If you are looking to take a more data-driven approach to product management, it will take more than running a few reports (although that is a great place to start). This guide will help you think about product data in a deeper way — including what to measure and how to glean meaningful insights. Let's get started:
Types of product data
Product data is a broad term. It can encompass everything from website traffic to feature usage and sprint velocity. Yet a few common themes emerge — broadly, product data offers insights into your customers, performance, and progress. It should help you answer questions like:
What problems are my customers trying to solve?
How is my product performing and contributing to the business?
How efficiently is the product team working to deliver the product?
The following table includes a brief overview of these three important "buckets" of product data and what kind of metrics and information each includes. Click into the guides linked within the table for a deeper dive into each type. (Keep in mind that the specific metrics and methods you use will vary based on your product and the resources available to you.)
Product data type | Why it matters | What information it includes |
Customer data | Helps you understand customers' needs, challenges, and goals — as well as their thoughts and feelings about using your product | Customer feedback collected via quantitative methods (polls, A/B tests, NPS scores, etc.), qualitative methods (interviews, forums, focus groups, etc.), or blended methods (like an ideas portal) Read more about customer data. |
Performance data | Highlights how your business and product are performing against goals and succeeding overall | Business metrics such as annual revenue and conversion costs, plus product usage metrics such as feature usage and daily active users Read more about product metrics and product analytics. |
Progress data | Shows the product team's efficiency in delivering against the roadmap and helps ensure accurate planning | Metrics such as percentage of work completed and number of features shipped, plus reports such as burndown charts Read more about progress reports. |
Monitoring these types of product data sets you up with a great baseline for making more informed product decisions. A well-rounded view of product data helps you keep everyone's best interests in mind — across your customers, business, and team — as you decide what to build next.

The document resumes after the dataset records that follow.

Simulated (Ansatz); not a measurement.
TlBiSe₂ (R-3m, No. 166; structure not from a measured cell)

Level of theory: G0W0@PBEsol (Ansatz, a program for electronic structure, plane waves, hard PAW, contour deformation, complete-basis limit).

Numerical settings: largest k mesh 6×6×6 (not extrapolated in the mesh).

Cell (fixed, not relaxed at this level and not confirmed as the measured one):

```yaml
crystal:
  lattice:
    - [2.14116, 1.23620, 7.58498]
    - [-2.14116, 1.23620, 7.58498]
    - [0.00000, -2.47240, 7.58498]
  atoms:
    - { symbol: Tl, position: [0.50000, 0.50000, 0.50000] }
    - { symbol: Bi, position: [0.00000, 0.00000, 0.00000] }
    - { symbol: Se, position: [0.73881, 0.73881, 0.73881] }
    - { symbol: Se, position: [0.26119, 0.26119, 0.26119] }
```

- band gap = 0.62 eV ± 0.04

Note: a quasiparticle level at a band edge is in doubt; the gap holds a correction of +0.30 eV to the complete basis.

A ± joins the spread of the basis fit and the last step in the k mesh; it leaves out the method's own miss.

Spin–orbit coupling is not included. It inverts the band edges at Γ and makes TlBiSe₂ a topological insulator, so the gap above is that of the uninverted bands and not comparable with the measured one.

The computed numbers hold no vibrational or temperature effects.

How to bring types of product data together
It is always a good idea to explore possibilities from various angles. But when you are looking at multiple types of product data, it becomes a lot to sift through — especially when data points appear to go in different directions. How do you synthesize it all?
It starts by coming together as a team. Product managers are not the only ones who care about data — leadership and other groups (including engineering, marketing, and support) rely on it too. They can help you discern what is most important to track and give input on the best ways to do so. Together, you will decide what to measure, how you will pull the data, and who is responsible for monitoring each data source.
From there, a framework can help you incorporate multiple data types into your decision-making. Take feature prioritization, for example. A simple 2x2 prioritization matrix lets you compare factors such as customer needs against concerns like development costs. You could also take a more disciplined approach by weighting and aggregating your data to balance multiple inputs.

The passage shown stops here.